How With-Profits Funds Work
A with-profits fund pools your money with thousands of other policyholders and invests across a mix of equities, bonds, property, and cash. The fund manager smooths returns over time, holding back some gains in good years to bolster payouts in bad years. This smoothing mechanism aims to provide steady, predictable growth.

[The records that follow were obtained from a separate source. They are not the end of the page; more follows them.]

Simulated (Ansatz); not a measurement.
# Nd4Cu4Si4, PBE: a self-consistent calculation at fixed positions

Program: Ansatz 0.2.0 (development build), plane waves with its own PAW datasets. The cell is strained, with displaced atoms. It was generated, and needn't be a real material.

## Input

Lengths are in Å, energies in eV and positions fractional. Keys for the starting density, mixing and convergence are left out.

Returns are paid to you through two types of bonus:
- Annual (reversionary) bonuses — added to your policy each year and, once declared, usually cannot be taken away
- Terminal (final) bonus — a one-off payment when you retire, transfer, or cash in your policy. This is not guaranteed and can be reduced or removed entirely
The Problem with Modern With-Profits Funds
Several factors have made with-profits funds less attractive in recent years:
| Issue | Impact on You |
|---|---|
| Declining bonus rates | Annual bonuses have fallen from 5–7% in the 1990s to 0.5–2% for many funds today |
| High charges | Many with-profits policies carry annual charges of 1–2%, compared to 0.1–0.5% for modern index funds |
| Opaque management | It is difficult to see exactly how your money is invested or what charges you are paying |
| Conservative asset allocation | Many funds have shifted heavily into bonds and cash, reducing growth potential |
| Closed funds | Many with-profits funds are closed to new business, meaning no new money flows in while the fund gradually runs down |
Market Value Adjustments (MVAs)
An MVA is a reduction applied to your policy value when you transfer or surrender during periods of poor investment performance. It adjusts your payout down to reflect the true underlying asset value, preventing you from taking out more than your fair share at the expense of remaining policyholders.
Guaranteed Annuity Rates: The Hidden Treasure
Some older with-profits policies (typically those started before 1990) include guaranteed annuity rates (GARs). These are contractual rates at which you can convert your fund into a retirement income, and they are often dramatically higher than anything available on the open market today.
A GAR might guarantee an annuity rate of 11%, meaning a £100,000 fund provides £11,000 per year of retirement income. The open market equivalent might only be £5,000–£6,000 per year. Giving up a GAR is almost never in your interest.
When Switching Might Make Sense
- Your policy has no guaranteed annuity rate or other valuable guarantees
- Bonus rates have been very low for several years and the fund is closed to new business
- Charges are significantly higher than modern alternatives
- You want more control over your investment strategy
- You can exit without an MVA penalty
When You Should Stay Put
- Your policy has a guaranteed annuity rate
- Your policy has a guaranteed minimum fund value or growth rate
- An MVA would significantly reduce your transfer value
- You are close to an MVA-free exit date or retirement date
- The terminal bonus represents a large proportion of your total fund value
Next Steps
Dig out your original policy documents and check for guaranteed rates or other valuable features. Request an up-to-date fund value and transfer value from your provider, and ask specifically whether any MVA would apply. Then speak to an independent pension adviser who can compare your with-profits policy against modern alternatives and help you decide whether switching is in your interest.